Fresh from the fray of “Retardgate,” as some media outlets called it, Sarah Palin this week sought to expose another dark and insidious force aligned against her. By which she meant an episode of the TV cartoon Family Guy. On the episode in question, the awkward teen character Chris Griffin dates a girl who has Down syndrome—and at one point identifies her mother as “the former governor of Alaska.”
Palin chose one of her preferred media forums—her Facebook page—to argue that the line of dialogue “mocked” her special-needs son, Trig. She called it “another kick in the gut,” powerful language that’s apparently calculated to remind us she’s been hurt before, and the blows are felt most in that part of the body where intuitions—and babies—come from. In effect, she’s saying the blows are an attack on common sense, disabled children and womankind.
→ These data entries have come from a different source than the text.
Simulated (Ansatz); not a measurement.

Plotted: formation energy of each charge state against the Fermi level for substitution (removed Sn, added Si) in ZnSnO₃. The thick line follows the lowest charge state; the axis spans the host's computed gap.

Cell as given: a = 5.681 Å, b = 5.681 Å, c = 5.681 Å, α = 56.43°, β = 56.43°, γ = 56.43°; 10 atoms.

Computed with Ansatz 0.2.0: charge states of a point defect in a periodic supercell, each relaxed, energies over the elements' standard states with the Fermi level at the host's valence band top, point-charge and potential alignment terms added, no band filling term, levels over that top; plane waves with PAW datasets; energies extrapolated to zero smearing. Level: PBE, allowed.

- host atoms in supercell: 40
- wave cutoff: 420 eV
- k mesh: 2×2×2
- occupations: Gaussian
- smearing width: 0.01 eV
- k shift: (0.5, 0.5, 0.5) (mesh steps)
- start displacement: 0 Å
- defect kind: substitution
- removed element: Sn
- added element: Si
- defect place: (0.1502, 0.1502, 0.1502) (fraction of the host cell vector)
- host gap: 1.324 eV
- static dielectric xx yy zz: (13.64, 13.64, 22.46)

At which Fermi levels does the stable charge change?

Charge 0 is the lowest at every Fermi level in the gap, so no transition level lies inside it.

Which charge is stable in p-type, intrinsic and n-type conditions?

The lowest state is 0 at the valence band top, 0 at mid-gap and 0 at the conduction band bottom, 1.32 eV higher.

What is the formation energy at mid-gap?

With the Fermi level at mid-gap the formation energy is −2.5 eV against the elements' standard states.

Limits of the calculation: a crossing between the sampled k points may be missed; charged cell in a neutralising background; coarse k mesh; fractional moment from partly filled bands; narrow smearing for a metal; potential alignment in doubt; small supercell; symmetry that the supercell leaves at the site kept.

But irony is a harsh master: the cartoon character in question was voiced by a woman with Down syndrome, professional actress Andrea Fay Friedman, and she thinks Palin is the one who lacks common sense—or at least “a sense of humor” or “sarcasm.”
“I was making fun of Sarah Palin, but not her son,” Friedman tells the New York Times today in a candid interview.
Beyond its obvious problems, Palin’s latest claim of victimhood certainly isn’t helping endear her to the public. As Kevin Drum noted last week, the more Americans see of Palin, the less they like her. And the responses to Palin’s Family Guy comment on Facebook—there were 10,567 and counting as this story went online—are largely unsupportive of the former governor’s viewpoint.
Friedman, too, thinks Palin’s concern for special-needs children is disingenuous. “My mother,” she says, “did not carry me around under her arm like a loaf of French bread the way former Governor Palin carries her son Trig around looking for sympathy and votes.”